Winters in London can be damp and dreary. The British capital sits at 51.5 degrees latitude north – roughly equivalent to the Canadian city of Calgary – and in December, the British capital can descend into darkness by 4:30 p.m.
To provide some light and boost demand for London businesses, the city is sponsoring a four-day light festival that continues through Jan. 21. “Lumiere London” features more than 50 installations by artists from Europe and North America and is organized by Artichoke, a charity that produces art for public spaces.
“Lumiere festival is fantastic, because it is the darkest time of the year,” said Jo Pocock, artistic director of the Lantern Company, one of the participants. “It’s a great way of bringing visitors to the city.”
And brighten spirits in the long, dark winter months.
“It’s harder to get up and that’s why we need beauty,” said Marie-Anne Souloumiac, who works for Studio Roosegaarde, a Dutch firm that created Waterlicht, an installation of undulating blue lights and smoke designed to resemble a flood. “It sparks up your imagination and that’s what we need, especially in those dark days.”
London blocked off major streets, creating pedestrian-only zones for the exhibition. Thousands have flocked to installations scattered across some of the city’s most famous areas, including Mayfair, King’s Cross, the West End, Westminster and South Bank.

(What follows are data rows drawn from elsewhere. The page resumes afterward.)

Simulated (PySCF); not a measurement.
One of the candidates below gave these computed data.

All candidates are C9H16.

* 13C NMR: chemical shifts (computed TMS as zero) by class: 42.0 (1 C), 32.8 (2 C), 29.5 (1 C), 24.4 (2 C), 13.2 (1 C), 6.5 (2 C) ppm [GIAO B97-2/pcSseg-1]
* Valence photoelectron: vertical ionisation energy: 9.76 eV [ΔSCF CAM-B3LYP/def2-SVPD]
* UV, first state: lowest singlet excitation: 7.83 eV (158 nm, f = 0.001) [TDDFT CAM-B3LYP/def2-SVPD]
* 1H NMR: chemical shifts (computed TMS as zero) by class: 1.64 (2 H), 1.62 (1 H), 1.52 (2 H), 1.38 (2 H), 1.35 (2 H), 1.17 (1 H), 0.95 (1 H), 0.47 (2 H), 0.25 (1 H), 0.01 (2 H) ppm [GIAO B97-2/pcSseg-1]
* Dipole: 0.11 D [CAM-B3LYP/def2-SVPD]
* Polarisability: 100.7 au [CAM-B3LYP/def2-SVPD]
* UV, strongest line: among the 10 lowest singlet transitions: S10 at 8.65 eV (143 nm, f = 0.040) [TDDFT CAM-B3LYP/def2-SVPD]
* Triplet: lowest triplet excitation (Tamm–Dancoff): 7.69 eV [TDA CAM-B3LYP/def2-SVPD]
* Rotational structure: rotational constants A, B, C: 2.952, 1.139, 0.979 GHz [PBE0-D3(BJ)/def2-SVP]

Some of the more striking installations:
Waterlicht: Inspired by concerns about global warming and rising sea levels, this installation by Dutch artist Daan Roosegaarde creates a “virtual flood” of waves using blue light and smoke in Granary Square. It’s next to a canal north of King’s Cross rail station.
Entre les Rangs: “Thousands of illuminated, flower-like reflectors” carpet a lawn north of King’s Cross rail station and change color amid flashing blue, green and yellow lights. The installation by Rami Bebawi of Canada’s KANVA architecture collective is “a tribute to fields of wheat that shimmer in the wind,” says the installation’s publicity material.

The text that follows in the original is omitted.